Simple Tensorflow 2.x Cookbook for easy-to-use

Tensorflow1 Cookbook

Contributions

In now, this repo provides general architectures and functions that are useful for the GAN and classification.

I will continue to add useful things to other areas.

Also, your pull requests and issues are always welcome.

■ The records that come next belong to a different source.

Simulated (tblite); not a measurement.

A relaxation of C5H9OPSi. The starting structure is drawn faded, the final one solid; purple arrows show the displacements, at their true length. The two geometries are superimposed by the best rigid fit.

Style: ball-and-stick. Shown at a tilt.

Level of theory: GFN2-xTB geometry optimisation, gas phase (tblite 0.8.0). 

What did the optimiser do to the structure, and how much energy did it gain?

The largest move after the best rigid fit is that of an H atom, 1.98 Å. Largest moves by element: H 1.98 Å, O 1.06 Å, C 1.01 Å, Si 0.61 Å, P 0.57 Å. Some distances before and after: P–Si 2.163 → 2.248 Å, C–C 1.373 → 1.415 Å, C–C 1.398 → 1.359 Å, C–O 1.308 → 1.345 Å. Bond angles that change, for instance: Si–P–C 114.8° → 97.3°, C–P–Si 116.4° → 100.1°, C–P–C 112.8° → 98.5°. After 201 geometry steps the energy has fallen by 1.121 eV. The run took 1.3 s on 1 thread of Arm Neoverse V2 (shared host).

And tell me what you want to implement on the issue. I'll implement it.

Functional vs Sequential

Functional API [Template code]

Pros

  • More fast than Sequential
  • More easy to create a flexible model architecture
    • Easy to use some layer operaions like concatenate, add , ...

Cons

  • Define tf.keras.layers.Input
    • You have to know the shape of input tensor
  • Define tf.keras.Model
    • You have to create the Model constructor at the end

Sequential API [Template code]

Pros

  • Simple to use
    • Similar to Pytorch style

Cons

  • Hard to create a flexible model architecture

Example code


How to use

1. Import

Funtional API

  • ops_functional.py
    • Functional API operations
    • from ops_functional import *

Sequential API

  • ops_sequential.py
    • Sequential API operations
    • from ops_sequential import *

Common

  • utils.py
    • image processing + something useful functions (e.g. automatic_gpu_usage)
      • automatic_gpu_usage : Automatically manage gpu memory
      • multiple_gpu_usage : You can set gpu memory limit
    • from utils import *

2. Network template

Functional API

from ops_functional import *
from utils import *

automatic_gpu_usage() # for efficient gpu use

input_shape = [img_height, img_width, img_ch]
inputs = tf.keras.layers.Input(input_shape, name='input')

# architecture
x = conv(inputs, channels=64, kernel=3, stride=2, pad=1, pad_type='reflect', use_bias=False, sn=False, name='conv')
x = batch_norm(x, name='batch_norm')
x = relu(x)

x = global_avg_pooling(x)
x = fully_connected(x, units=10, sn=False, name='fc')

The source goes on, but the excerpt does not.